The Saga Pattern Explained

Intermediate 10 min read

What you'll learn

✓Why distributed transactions are hard
✓How sagas replace 2PC in microservices
✓Choreography vs orchestration
✓How to design compensating actions

Prerequisites

•Basic microservices knowledge

The moment your business logic crosses two services, the comfortable world of database transactions disappears. The saga pattern is the most widely used answer to the question of how to keep multi service operations consistent without resorting to distributed locks.

What and why

A saga is a sequence of local transactions, each in a different service, where every step has a defined compensating action that undoes its effect. If any step fails, the saga runs the compensations of the previously completed steps in reverse order, leaving the system in a consistent state.

The reason to bother is that two phase commit, the classic distributed transaction protocol, scales badly and couples services tightly. Sagas trade strict atomicity for availability and autonomy, which is the right trade for most business workflows. You give up the illusion that the whole operation is one atomic act and instead model it as a small state machine you can reason about.

Mental model

Think of a saga as a checklist with an eraser. You walk down the list, ticking off boxes one at a time. If something goes wrong halfway, you walk back up the list, erasing what you ticked. The catch is that erasing is not the same as never having ticked. A charge has already been made, an email has already been sent. Compensation means doing the visible inverse, not pretending the step never happened.

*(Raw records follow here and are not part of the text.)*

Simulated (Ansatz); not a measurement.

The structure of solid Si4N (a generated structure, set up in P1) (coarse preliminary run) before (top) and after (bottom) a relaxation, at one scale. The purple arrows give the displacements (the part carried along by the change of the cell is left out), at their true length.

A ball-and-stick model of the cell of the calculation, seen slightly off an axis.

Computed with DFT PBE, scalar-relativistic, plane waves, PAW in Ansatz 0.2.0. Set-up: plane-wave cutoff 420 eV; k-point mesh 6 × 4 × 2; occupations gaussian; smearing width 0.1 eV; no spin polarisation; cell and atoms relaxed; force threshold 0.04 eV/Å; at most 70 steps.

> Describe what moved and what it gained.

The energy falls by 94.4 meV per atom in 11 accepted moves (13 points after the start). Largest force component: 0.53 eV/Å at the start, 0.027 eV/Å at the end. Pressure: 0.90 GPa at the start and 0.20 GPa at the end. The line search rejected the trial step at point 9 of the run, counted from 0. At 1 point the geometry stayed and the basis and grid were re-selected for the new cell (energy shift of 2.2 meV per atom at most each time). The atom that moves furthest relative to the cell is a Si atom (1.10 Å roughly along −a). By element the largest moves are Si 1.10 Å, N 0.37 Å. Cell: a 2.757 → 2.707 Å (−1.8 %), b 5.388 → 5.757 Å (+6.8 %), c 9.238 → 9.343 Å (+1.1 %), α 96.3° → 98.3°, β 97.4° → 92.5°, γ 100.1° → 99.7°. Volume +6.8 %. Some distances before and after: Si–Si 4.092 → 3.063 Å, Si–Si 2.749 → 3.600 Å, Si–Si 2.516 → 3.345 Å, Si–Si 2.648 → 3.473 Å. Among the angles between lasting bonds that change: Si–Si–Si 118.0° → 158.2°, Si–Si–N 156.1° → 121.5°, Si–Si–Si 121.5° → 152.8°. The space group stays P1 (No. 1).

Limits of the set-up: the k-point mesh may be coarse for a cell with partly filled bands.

That distinction (semantic rollback rather than true rollback) is what makes saga design interesting. You are not undoing time; you are designing forward facing actions that bring the world back to a consistent state.

Architecture

There are two common ways to coordinate the steps: choreography, where services react to each other’s events, and orchestration, where a central coordinator drives the flow.

Orchestration:
orchestrator -> order svc   -> ok
            -> payment svc -> ok
            -> shipping svc -> fail
            -> compensate payment, compensate order

Choreography:
order svc -> emits OrderCreated
payment svc -> reacts, emits PaymentCharged
shipping svc -> reacts, emits ShippingFailed
payment svc -> reacts to ShippingFailed, refunds
order svc -> reacts to PaymentRefunded, cancels

Saga orchestration vs choreography

Orchestration centralizes the workflow in one place. The orchestrator is a service (or a workflow engine like Temporal) that calls each step in order, listens for the result, and decides the next move. The flow is easy to read and debug because the entire saga lives in one file.

Choreography distributes the workflow across services connected by events. Each service listens for events it cares about, performs its local transaction, and emits the next event. There is no central coordinator. The flow is decoupled but harder to trace because it is implicit in the event topology.

Trade-offs

Orchestration is easier to understand and to change. New steps go into one place. Failure handling is explicit. The downside is that the orchestrator becomes a critical dependency and can drift into being a god service if you let it.

Choreography is more decoupled and resilient to coordinator outages, but the saga as a whole exists only in the heads of the engineers who designed it. Adding a step means touching every service that needs to react. Debugging a stuck saga often means tracing events across logs.

A second trade-off is around compensation. Some actions are not naturally reversible. You cannot un-send an email, but you can send a correction. You cannot un-charge a card, but you can issue a refund. Design compensations as new business actions, not as rollbacks, and accept that the user may see a brief window of inconsistency.

Practical tips

Make every step idempotent. Network retries are guaranteed and a saga that double charges on a retry is worse than no saga at all. Use a saga id or step id as the idempotency key on every external call.

Start with orchestration unless you have a strong reason to choreograph. The clarity is worth the small coupling cost, especially when the flow is more than three or four steps. Tools like Temporal, Camunda, or AWS Step Functions remove most of the implementation burden.

Log the saga state machine transitions explicitly. A saga that fails halfway through is one of the hardest things to debug if you only have per service logs. A central saga log lets you answer “where did this order get stuck” in seconds.

Wrap-up

The saga pattern replaces distributed transactions with a sequence of local ones plus compensations. The shift from “atomic rollback” to “semantic undo” is the conceptual jump that takes the most getting used to. Once you accept that, sagas become a clean and well supported way to model long running business workflows across services.